Business & Finance Social Media

The Don"ts of Twitter

You have signed up for Twitter and are starting to work with the interface, gaining more followers.
This will help you to get more out of Twitter.
However, there are some unwritten rules about Twitter that you should follow, both to be a good member of Twitter and also to get the most benefit out of Twitter for your reputation and the reputation of your business.
One of the main rules of Twitter is to not mass follow and unfollow people continuously.
What I mean by this is that you should not repeatedly follow and unfollow numerous people.
You do not want to falsely inflate and deflate the number of followers you have in your Twitter account.
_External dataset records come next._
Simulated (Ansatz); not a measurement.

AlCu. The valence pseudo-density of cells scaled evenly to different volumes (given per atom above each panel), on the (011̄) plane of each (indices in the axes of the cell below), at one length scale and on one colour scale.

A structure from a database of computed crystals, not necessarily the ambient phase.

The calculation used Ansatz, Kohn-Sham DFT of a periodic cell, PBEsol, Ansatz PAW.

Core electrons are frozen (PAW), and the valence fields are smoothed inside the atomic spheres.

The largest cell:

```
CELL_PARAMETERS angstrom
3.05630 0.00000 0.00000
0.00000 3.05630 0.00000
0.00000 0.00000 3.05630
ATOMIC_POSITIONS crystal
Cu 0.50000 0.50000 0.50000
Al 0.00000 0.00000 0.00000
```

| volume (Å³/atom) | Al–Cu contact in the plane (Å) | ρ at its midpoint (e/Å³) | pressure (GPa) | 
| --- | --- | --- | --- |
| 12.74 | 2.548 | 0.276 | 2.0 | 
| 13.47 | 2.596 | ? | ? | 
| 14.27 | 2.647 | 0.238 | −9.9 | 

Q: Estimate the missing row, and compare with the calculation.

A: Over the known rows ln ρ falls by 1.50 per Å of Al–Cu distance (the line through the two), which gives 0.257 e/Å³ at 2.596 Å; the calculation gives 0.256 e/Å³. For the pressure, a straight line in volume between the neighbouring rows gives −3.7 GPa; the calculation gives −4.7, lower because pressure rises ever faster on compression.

If you do this, Twitter will likely take notice, and certainly, the followers you have will take notice of these fluctuating numbers and realize that something is up, something that is likely fishy and unnatural.
It is natural to have a gradual increase and decline in your followers numbers.
After all, it takes time for people to learn about who you are, what you are about, what your expertise, and whether it is worth following you, both in terms of trust and in terms of what information you provide.
Similarly, you are bound to lose some subscribers over time as well - they may figure out that the information you are providing isn't what they are looking for, they're just trying to manage their Twitter account in a more efficient manner, etc.
Again, gradual increases and declines are natural.
Hopefully, if your follower count is increasing or decreasing by a few hundred or thousand every day, people are going to start taking notice, and chances are, they're going to be suspicious.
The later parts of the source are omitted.